The following are excerpts from an article published in the Financial Review's Christmas special, December 22 - 26, 2000, by Alan Kohler:
"There is an unpleasant realisation beginning to creep over corporate Australia that it is getting harder to think of good reasons for staying home. For executives and professionals, Australia is no longer the magnet it was. It used to be called a brain drain, but now whole corporations are preparing to leave."
"Australia's marginalisation is entering a new phase: being ignored by the world is galling enough but Australian companies with global ambitions are beginning, a little guiltily, to do the same. Veteran company director Stan Wallis warned in the past week that there would be an exodus of Australian companies unless Something Is Done - and there is every sign he is right, as National Australia Bank prepares to follow Rio Tinto in becoming a London-based dual-listed company and several others are said to be packing their bags."

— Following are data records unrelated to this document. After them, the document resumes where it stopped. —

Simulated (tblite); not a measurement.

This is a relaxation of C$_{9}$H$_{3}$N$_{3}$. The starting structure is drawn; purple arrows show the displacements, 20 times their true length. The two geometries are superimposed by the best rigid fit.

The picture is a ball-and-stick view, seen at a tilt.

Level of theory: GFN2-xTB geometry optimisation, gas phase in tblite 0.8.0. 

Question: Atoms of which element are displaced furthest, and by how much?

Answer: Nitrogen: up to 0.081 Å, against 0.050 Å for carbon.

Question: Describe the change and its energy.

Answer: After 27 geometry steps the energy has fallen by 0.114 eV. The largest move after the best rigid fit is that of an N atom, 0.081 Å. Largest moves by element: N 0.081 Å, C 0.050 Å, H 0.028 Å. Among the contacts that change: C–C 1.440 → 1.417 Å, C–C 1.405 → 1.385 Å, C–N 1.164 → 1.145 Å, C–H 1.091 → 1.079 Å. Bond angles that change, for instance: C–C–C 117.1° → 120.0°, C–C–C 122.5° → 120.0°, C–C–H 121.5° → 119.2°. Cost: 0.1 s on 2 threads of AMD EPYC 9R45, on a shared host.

"One of the core competencies in running a major corporation is the ability to take advantage of industry rationalisations and opportunities for business growth. In other words, deal-making."
"No matter how good or senior the local branch manager is, there is no substitute for the boss being on the ground and able to know what's happening and react quickly. Deals happen every day in the clubs, restaurants and boardrooms of Europe and the US - it is the way that companies grow and develop. It is very difficult for an Australian chief executive to muscle in on the action by telephone from the other side of the world, or from a strange hotel room."
"That consummate communicator, Rupert Murdoch, understood this first. Not only did he move to the US, he became a US citizen to improve his ability to do deals unhindered. More and more Australian chief executives, frustrated by late nights and early mornings on the phone, and still feeling left out, are coming to the same conclusion."
"Globalisation is without doubt the number one issue for Australian businesses as the new century begins, and the difficulty of running a global business from Australia is the number one problem associated with it. Indeed the prospect of becoming so marginal a player in the global economy that even our own companies can't stay here, raising the prospect of a spiral of irrelevance, has snuck up on Australia."